Lume Cannabis to take over Skymint grow operation

Lume Cannabis to take over Skymint grow operation

This story was republished with permission from Crain’s Detroit and written by Dustin Walsh.

Lume Cannabis Co. plans to take over the large cannabis grow facility near Lansing that’s being abandoned by competitor Skymint.

Lume signed a letter of intent on Friday to become the lessee of the 56,000-square-foot Harvest Park facility at 10070 Harvest Park in Dimondale.

Skymint is shuttering its operations at the facility, owned by massive cannabis property developer Innovative Industrial Properties, by March 1 as part of its restructuring effort coming out of a months-long receivership.

The operation was Skymint’s last cannabis growing center in the state. Instead, Skymint will source products from other growers and continue to operate its 22 retail locations across the state.

Lume will continue due diligence before officially signing a long-term lease with IIP, but the plan is to occupy the facility in the next 90 days, said Doug Hellyar, president and COO of Lume, one of the state’s largest cannabis growers and the largest retailer by number of locations.

The company is working to obtain a local license from the village of Dimondale before it takes over the facility, he said.

Lume plans the first harvest at the Harvest Park facility in August. Then plants will be flash-frozen and shipped to its processing facility in Evart. Once operations are stable, the company plans to move its solventless extraction operation to the Dimondale facility, Hellyar said.

Eventually, the Dimondale operation will become its exclusive location for its live rosin product called Lume Gold Label, which is a concentrate product used in vapes and in smokable cured form.

“We need it because our product is in high demand and we can’t satisfy demand for our Gold Label product with our current footprint,” Hellyar said.

Hellyar claims when fully operational, the Dimondale facility will be the largest dedicated facility for live rosin in the state, possibly the nation.

Lume plans to invest millions of dollars into a new lighting system at Harvest Park as well as other upgrades.

Moving extraction operations to Dimondale will clear space for Lume to expand growing operations at its more than 200,000-square-foot facility in Evart.

Skymint once employed 143 at the Harvest Park facility. Some of those employees will likely be retained for the Lume grow operation, but the total number is not yet known, Hellyar said.

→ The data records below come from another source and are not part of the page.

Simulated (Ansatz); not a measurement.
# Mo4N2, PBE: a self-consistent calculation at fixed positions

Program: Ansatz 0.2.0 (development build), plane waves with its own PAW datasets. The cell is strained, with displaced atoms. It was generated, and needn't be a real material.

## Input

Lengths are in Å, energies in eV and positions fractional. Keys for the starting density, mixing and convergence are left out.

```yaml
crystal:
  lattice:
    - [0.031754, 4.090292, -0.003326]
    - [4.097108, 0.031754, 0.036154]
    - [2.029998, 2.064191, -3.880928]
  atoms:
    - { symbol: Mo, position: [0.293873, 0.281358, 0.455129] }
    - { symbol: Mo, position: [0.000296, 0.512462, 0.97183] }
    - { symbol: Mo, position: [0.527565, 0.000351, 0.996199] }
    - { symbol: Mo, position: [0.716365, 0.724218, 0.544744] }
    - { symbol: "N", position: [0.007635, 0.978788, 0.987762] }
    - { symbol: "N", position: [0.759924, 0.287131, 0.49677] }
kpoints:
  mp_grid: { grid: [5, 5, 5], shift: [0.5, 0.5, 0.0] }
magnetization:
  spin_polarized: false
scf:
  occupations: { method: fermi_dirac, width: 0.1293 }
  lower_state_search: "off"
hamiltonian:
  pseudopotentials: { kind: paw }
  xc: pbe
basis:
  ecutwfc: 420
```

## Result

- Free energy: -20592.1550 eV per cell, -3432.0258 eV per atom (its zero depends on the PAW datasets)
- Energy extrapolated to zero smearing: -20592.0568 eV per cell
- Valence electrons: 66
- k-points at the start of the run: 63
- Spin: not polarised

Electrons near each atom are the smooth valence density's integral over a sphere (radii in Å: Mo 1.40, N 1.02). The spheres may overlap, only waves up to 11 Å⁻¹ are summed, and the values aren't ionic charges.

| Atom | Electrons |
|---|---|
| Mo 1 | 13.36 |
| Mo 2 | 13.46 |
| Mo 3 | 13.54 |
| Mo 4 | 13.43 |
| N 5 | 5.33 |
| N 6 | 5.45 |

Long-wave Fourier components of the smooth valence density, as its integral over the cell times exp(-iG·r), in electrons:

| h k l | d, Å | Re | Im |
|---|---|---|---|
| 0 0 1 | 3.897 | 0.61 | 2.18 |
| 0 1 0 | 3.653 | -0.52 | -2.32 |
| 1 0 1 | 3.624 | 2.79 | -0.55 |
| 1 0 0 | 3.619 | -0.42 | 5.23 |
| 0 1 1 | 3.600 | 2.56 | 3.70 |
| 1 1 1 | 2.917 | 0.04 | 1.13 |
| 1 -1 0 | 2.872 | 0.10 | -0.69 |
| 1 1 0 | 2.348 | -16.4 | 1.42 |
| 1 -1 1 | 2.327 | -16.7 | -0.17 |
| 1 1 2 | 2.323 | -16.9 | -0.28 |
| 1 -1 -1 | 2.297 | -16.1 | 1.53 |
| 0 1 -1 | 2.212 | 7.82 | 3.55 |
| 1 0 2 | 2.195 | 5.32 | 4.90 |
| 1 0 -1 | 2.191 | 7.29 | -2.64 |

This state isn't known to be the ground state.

Skymint is beginning layoffs at the facility this week.

The embattled Skymint entered receivership in March last year after being sued by their primary lender, Canada’s Tropics LP, to whom they owed $127 million.

Tropics, under a new entity called Skymint Acquisition Co., acquired the assets of Green Peak Industries, doing business as Skymint, out of receivership for $109.4 million in a stalking horse bid in October. Tropics is a subsidiary of Sunstream Bancorp., which is a joint venture with the publicly-traded SNDL Inc. (NASDAQ: SNDL).

Under the deal, Tropics acquires Skymint’s cultivation assets as well as 22 retail leases with dispensaries that produced annualized sales of approximately $68 million in September, the company said in a news release.

In April, Skymint ceded its lease on the former Summit Sports and Ice Complex near Lansing. The company planned to double its marijuana production capabilities with the facility but never completed the build-out. Skymint surrendered the 176,000-square-foot facility and 21 acres back to developers IIP, the country’s largest cannabis property developer.

Meanwhile, Lume has continued to grow and plans to generate more than $200 million in revenue this year.

The company operates a grow facility in Evart and 38 dispensaries across the state.